That Halliday missed three fine chances, and crossed badly for three or four more, shows character. If Andy Halliday goes on to play a thousand games as a professional footballer, and if this represents the worst of those games, he will be able to say that his head never dropped.

And his spirit never dropped, and he did not sulk, and he did not flinch, and that he saw the game out on the winning side.

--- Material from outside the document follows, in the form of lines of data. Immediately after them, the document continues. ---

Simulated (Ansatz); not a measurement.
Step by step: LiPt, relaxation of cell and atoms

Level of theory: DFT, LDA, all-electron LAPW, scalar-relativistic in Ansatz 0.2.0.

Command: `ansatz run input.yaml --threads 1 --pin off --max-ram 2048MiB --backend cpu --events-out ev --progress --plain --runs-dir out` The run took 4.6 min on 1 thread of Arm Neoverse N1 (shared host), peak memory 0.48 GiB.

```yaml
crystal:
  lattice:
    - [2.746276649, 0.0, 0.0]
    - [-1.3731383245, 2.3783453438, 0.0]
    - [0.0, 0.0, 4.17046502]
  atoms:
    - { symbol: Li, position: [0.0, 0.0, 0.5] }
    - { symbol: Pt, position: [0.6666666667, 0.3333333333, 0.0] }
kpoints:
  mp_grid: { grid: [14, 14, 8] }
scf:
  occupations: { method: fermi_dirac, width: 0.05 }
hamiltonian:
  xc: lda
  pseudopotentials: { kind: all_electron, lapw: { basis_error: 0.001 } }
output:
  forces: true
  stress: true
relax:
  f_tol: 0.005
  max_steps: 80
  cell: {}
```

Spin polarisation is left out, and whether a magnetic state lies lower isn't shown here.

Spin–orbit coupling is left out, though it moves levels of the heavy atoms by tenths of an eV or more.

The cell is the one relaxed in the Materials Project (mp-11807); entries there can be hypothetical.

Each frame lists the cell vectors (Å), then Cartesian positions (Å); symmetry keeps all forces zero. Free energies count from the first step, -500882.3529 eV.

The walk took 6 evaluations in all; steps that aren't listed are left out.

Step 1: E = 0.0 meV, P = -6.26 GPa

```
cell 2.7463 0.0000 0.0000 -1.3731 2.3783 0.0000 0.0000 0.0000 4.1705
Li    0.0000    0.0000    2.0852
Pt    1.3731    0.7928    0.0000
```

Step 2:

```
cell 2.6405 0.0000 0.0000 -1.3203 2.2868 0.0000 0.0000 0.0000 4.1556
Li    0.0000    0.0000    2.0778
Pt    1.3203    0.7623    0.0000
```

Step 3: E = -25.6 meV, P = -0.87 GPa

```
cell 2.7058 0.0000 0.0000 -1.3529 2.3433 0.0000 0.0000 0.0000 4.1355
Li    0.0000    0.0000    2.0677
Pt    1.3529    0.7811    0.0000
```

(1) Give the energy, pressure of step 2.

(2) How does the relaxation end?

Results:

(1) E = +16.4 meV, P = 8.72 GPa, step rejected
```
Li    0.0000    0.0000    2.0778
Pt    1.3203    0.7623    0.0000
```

And that, dear reader, I find impressive.

Mr. Roy Eric Carroll

You start young catching and kicking a ball and then you are crossing seas to the East coast where you are the man who comes off the bench when the goalkeeper scores goals but you get your chance and you take your chance and your career goes forward to promotion and then to every boy’s best dream and Old Trafford. You play for the biggest clubs. You win FA Cups. You play in Europe. You play in World Cup Qualifying for your country. You have the career that the people who set you on your way from Ballinamallard United could only have dreamed of you having.

But you are remembered for one thing.

Just one thing.

It is cruel and unfair and you try and you try again and again to unblot the page but it cannot be done.

Perhaps the next performance will be the one you are remembered for? Perhaps the next rush out of the goal to clear the ball will be what people remember when they hear the name. Perhaps, perhaps, perhaps,

perhaps, perhaps,

perhaps.

Mr. Billy Steven Knott

The single moment.

It was in the minutes before half time when Thompson played a ball back to Roy Carroll who seemed to come to the edge of his box looking to pick up the ball, then pushed out and seemed to push Billy Knott while on the floor but Knott slipped a ball to Andy Halliday who dribbled to the touchline and while Carroll returned to his goal by the time Halliday found Knott who hit into the net as Mullins tried to clear.

Carroll’s extra-area activity had cost County, and ultimately broke their record of not losing on their travels.

And Bradford City went into the new year in the play off places.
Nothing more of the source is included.